It's fair to imagine that those who celebrated another year of the internet at the New Statesman's 2006 awards ceremony were feeling pretty pleased with themselves. Not since the time of the pre-Millennial boom has new media made so many headlines in one year, at least in those publications still printing on dead trees; and for good reason.

The financial columns bulged with speculation, as media giants gobbled up minnow start-ups for unbelievable sums, after the first dotcom bubble burst. The international pages were full of stories from across the Atlantic of Silicon Valley collusion in Chinese repression and plots to destroy the neutrality of the internet. More recently, the old guard of the British press have taken their first steps into citizen journalism, via podcasting and other such endeavours dismissed as mere fripperies only two years ago. And the Westminster blogging scene finally broke its first story in the national press.

First, let's get the money stuff out of the way. In July last year, Rupert Murdoch's News Corporation bought the parent company of social networking site MySpace for $580m. In September, eBay snagged internet telephony leader Skype for $2.6bn. Then a pre-Christmas spree saw ITV forking out $208m for Friends Reunited, and Yahoo! grabbing social bookmarking company del.icio.us for an undisclosed sum rumoured to be in the tens of millions. And in March this year Google came out of the closet as a competitor to Microsoft when it bought online word processing site Writely. Those in the know followed the action on former VC Michael Harrington's blog, Techcrunch, where European endeavours like RSS-driven personal homepage Netvibes were just as likely to get a mention as Silicon Valley start-ups.
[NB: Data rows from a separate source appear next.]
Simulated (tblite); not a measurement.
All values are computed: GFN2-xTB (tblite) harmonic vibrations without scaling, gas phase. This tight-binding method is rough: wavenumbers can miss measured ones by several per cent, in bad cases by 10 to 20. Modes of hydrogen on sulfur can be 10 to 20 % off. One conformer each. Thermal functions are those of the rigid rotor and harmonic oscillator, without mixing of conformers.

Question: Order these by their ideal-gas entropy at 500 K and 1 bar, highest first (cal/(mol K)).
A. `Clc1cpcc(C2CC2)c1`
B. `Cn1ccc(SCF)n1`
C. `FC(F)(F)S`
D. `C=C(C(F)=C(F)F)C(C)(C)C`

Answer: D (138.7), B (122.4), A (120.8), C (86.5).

Meanwhile, serious debate on internet governance finally seeped out of the niche press into the mainstream. At the World Summit on the Information Society in November, we debated whether the UN or US-backed ICANN should "control the internet". Then, when Google launched services in China which returned rather odd results for the search term "democracy" we held Larry Page, Sergey Brin and their counterparts at Yahoo! and MSN to account for collaborating with the authorities while the Chinese government was suppressing dissent.

And when US telcos offered to "improve" the web with what looked like two-tiered pricing, we cried "network neutrality" and took to the streets in protest. Well, almost. But we cared, at least; we understood. And for those who have been campaigning on similar issues for years, that's a heartening step forward.

Perhaps the reason old media gave a care this time around was the investment they had started to make in the medium. In May 2005, the BBC had announced a download and podcast trial, but it wasn't until November, when the Guardian launched, with much fanfare, the Ricky Gervais podcast, that the potential for the new form of audio distribution became clear. Gervais's riffs with Stephen Merchant and Karl Pilkington will go down in the Guinness book of records as the most popular podcast to date, with more than a quarter of a million downloads.

In March The Guardian launched Comment is Free, its take on citizen media. Although both Tony Blair and Hannah Pool, among others, got a rough ride from the seasoned bloggers who populated the site's comment stream, columnists like Timothy Garton-Ash got it right, using the space as a resource to consult readers on future ideas. Meanwhile, BBC Online unveiled a new focus on user-generated content as part of its Creative Future strategy and Reuters partnered with international blogging activists Global Voices, having brought hundreds of GV bloggers from all over the world to a special conference in their Canary Wharf headquarters in December.

All this establishment action only served to encourage the grassroots. At the launch party for this year's awards, the New Statesman's own Kathryn Corrick looked forward to the day that UK bloggers got their first scoop in the national press. It wasn't long in coming. When Guido Fawkes led with a story the papers were too scared to print on John Prescott's "third mistress" it added fuel to the fire already raging over his connections with US billionaire Philip Anschutz, and led to some embarrassing bumbling by the Deputy PM live on Radio 4's Today programme: "I think that it's called the internet or something - blogs is it? - I don't know, I have only just got used to letters, I haven't got used to all this new technology."

And so, as the sun sets on this year's awards, the mind turns to what might be in store for next year. The web is in hyperdrive. No doubt the events of next year will dwarf the money, contention, influence and scandal generated by online activity in 2005-2006. Here's to it.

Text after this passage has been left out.